When several people comment, positively or negatively, about the same thing then that’s a pretty sure sign. In this poem, no one liked “sun becoming a low pomegranate.” The best explanation was that, after the literal lists of food, a food metaphor seemed contrived. So, I can just remove it for now. But if I can replace it with a simple, strong description that would be better. What did the sunset really look like? That’s the question I always ask. What really happened? Tell the precise truth.
It took an hour, and I’m not sure I like it. Along the way, I typed and deleted a lot of ideas, and finally just wrote whatever I was thinking, trying to be in the same place as the couple in the poem. That looked like this.
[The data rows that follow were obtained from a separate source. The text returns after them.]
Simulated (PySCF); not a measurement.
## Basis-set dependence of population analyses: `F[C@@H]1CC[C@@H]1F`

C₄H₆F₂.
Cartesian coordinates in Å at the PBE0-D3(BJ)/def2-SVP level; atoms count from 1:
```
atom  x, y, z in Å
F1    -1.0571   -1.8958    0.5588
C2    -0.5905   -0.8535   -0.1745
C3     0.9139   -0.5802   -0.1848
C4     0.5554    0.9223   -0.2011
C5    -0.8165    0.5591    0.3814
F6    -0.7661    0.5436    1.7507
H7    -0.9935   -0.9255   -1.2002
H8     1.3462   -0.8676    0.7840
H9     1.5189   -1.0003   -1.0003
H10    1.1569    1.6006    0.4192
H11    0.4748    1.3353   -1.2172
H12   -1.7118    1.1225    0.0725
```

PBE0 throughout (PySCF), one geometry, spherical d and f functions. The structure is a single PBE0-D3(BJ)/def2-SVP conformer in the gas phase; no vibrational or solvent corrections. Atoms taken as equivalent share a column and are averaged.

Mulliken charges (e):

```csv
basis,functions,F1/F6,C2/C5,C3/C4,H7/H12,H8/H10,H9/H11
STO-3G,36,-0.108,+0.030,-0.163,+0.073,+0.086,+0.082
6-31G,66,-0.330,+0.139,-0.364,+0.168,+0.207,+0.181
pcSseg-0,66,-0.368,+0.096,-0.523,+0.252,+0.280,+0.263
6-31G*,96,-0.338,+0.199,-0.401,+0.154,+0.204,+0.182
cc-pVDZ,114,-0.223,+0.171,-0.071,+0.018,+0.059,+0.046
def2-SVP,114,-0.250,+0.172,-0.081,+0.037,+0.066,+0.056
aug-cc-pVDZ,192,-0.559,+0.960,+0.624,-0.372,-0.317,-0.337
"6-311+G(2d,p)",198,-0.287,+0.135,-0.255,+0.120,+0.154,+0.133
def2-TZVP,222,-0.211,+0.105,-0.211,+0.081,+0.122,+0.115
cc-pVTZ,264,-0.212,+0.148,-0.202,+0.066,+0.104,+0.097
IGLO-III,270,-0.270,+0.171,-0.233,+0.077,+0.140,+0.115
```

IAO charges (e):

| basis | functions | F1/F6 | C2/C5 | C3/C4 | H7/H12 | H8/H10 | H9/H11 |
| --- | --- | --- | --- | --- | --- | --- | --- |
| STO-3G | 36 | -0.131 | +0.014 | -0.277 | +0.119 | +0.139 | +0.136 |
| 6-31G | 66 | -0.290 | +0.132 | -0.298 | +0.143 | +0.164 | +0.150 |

if it rained, we would set outside to catch the rain, or catch the sunset on clear nights, the breeze coming through the screen like a sieve, touching our cheeks and forearms, blanketing our skin, the sunset rolling over the ground, the red sky becoming black, reflecting off the trees, matching the color of their trunks until they become invisible, as if the dark were poured into the air. We sip and watch the sky become the color of leaves. It’s as if we breathed out the sunset. On nights when it rained, we set our cups out to rinse. watching the night cover the trees, watching the trees absorb the sunset. yuck. until the sun gave up. Until the trees hid the sun. all the colors going black. leting the sun become red, then black. and watch the red sunset, or listen to the rain pelt tree leaves.
And I ended up using the last thing I wrote. So, this is the revision.
Before You Slept
On Mondays, we always ate baked gravy rolls, which are brown gravy ladeled over day-old rolls, with pepper, baked at 350 for fifteen minutes.
It was our only fasting, after weekends of excess, of wild turtle soup, and sweet potatoes stuffed with cinnamon-fried turkey, and sauteed rosemary shrimp, and garlic wheat buns, and Spanish reds, and Spanish whites, and…afterward…Spanish aperitifs,
which we would sip while spooning mint sorbet from metal bowls, and watch the red sunset, or listen to rain pelt the tree leaves, when you’d say, “I loved the first dark chocolate you gave me,” and I’d say, “It had half melted,” and you’d say, “I loved the other half.”
We’d finish our sherry and kiss while our lips were still wet and numb. You would always say, “I love you more than strawberries, more than a perfect London broil, more than juniper custard.” And I’d say, “I always look forward to tomorrow, to remembering you like this.”
And then we’d let the glasses rest, and find the bed. You’d be my furnace, while you slept, your breath making waves in the pillow.